We are given a language with only three letters letters $A,B,C$. Two words are equivalent if they can be transformed from one another using transformations of consecutive letters in a word like this: $ABA \leftrightarrow BAB$, $ACA \leftrightarrow CAC$ and $AA=BB=CC=\emptyset$

Decide if there are finite or infinite number of non equivalent words in this language if the following condition is added:

1) $BC=CB$;

2) $BCB=CBC$.

If there are a finite number of words, how many inequivalent words are there?

The problem can be quickly translated into group theory (which I didn't see...) like this:

A group has three generators $a,b,c$ with the following relations between them. Decide in each case if the group is finite/infinite. If finite, find the number of elements of the group.
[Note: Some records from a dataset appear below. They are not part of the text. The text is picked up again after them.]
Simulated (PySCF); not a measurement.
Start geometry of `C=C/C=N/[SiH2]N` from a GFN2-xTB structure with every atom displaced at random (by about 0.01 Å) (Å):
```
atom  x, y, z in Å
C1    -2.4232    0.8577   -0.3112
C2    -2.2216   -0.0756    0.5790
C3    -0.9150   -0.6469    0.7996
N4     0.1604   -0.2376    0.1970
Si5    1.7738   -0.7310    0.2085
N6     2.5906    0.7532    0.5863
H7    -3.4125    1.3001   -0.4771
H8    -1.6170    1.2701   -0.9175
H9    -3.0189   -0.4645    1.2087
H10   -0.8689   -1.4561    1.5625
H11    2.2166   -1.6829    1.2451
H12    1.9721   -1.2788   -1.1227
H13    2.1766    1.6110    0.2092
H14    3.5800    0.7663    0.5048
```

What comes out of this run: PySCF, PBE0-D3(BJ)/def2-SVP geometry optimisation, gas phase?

1) $a^2=b^2=c^2=e, \ (ab)^3=e, \ (ac)^3=3,\ (bc)^2=e$;

2) $a^2=b^2=c^2=e, \ (ab)^3=e, \ (ac)^3=3,\ (bc)^3=e$.

These are easily seen to be particular cases of Coxeter groups. The official proofs were based on finding actual geometrical models of the given Coxeter groups (this is always possible, although not very simple...). Of course, no one of the participants thought of it like this, and in case $1)$ it is possible to prove that there are finitely many words by proving that a large enough word, which is equivalent to a word of the form $ABCABC..., BABCABC...,BCABCABC...$ can be made shorter, but even if we prove that there are finitely many words, there is still the part when we need to count the different words, which can be very tricky. For the second problem no solution without Coxeter groups geometrical representation was presented.

My questions are:

1) Are there any results from which we can see directly from the relations given for the Coxeter group if the group is finite or not? I am interested especially in the 3 generators case, but maybe there are some results in the general case also.

2) Can we find the number of inequivalent words in the first part without using Coxeter groups?

3) Can you solve second part without using Coxeter groups?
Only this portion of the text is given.